It’s a week to go before the turkey goes into the Aga and a week before CC#3, for the first time, will find some spot cream in his stocking. But it is also a week before Mr M shows how perfect he is by buying me a Christmas present that is something that a) I want and love and b) I didn’t ask for. I can live in hope, after all.
I know I say this every year but men really are bad at buying presents, aren’t they? A present that I have asked for is not nearly as nice as one that Mr M has thought about, noticed that I would like and gone out of his way to acquire.
Aside from that, of course, we are in challenging economic times, so CCs#1, #2 and #3 will all be on the lookout for cost-effective presents.
CC#1, still cooking his way through life after his stint at Orchards Cookery School (he says he has put on half a stone this term), could make dinner one evening or bake me a cake.
CC#2 could put a load of music from his collection on to my iPod and then wrap it up and give it back to me. And CC#3 could write me a poem, preferably one not about anything military.
There cannot be many other 13-year-old boys who were as thrilled as he was recently to be taken for a birthday treat to the British Military Tournament. We attended the same night as HM the Queen, who I swear I saw take part in a Mexican wave. Not bad for 85.
But then I presume that she is possibly not exhausted with Christmas preparations. For even the most organised of us will always face unexpected challenges that send our plans awry.

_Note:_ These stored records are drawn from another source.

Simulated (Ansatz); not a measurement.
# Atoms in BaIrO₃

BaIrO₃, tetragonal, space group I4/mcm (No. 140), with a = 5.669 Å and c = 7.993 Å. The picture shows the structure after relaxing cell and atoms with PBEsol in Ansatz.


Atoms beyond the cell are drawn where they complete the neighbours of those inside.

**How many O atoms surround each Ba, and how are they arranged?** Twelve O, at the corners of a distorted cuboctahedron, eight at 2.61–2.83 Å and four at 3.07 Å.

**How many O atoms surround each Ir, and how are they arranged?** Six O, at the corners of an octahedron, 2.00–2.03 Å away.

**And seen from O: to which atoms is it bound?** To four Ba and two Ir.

My Fund Management Girlfriend has a senior job and many children and decided that the only way to get through her present-buying list was to set her alarm for 4am and do it then. She piled things into her online trolley and was congratulating herself with the thought that with two more early starts like this she would have everything done. Then she went to pay and found her credit card refused. She had to wait until the bank’s customer information opened to find out why. Sorry madam, they said, it was a precautionary measure: we assumed it had been stolen, because someone appeared to be using it in the middle of the night …
So what am I hoping for from my perfect man? An iPad, for a start – my mother-in-law, who is closer to 80 than 70, has one, and she is coming on a state visit in January – it will be very embarrassing if I am not up to speed by then. As usual, I seem to be the last person on the planet to adopt new technology.
Then, perhaps even more importantly, something to keep it in, preferably from Asprey. This could be the budget option, a calf leather sleeve for £150, moving up through the £400 proper fold-back cover (if Mr M goes for this, then in indigo, please) and, if he really wants to splash out, I am not averse to a sleeve in alligator (in slate) with purple lining at £2,950. There! Could anyone need more direction?
And for my stocking I would welcome a cookery-book holder and Robert Harris’s newish novel The Fear Index (the wife in which is based on my friend Absent Angela).
And what am I going to buy Mr M? He has been reading a lot of books about the second world war recently, following his half-term expedition to the Normandy beaches with CC#3. This makes a change from books about cricket (currently by his bedside is Nigel Chapman’s Bowled Over… and Out! which I admit even I enjoyed) and Australian Rules football.
And what is by my side of the bed? David Waller’s biography of the hugely famous Victorian strongman Eugen Sandow – it’s a fascinating look at celebrity culture of the period. No mention is made of what he bought his wife for Christmas, which is a shame. Because the title of the book is The Perfect Man.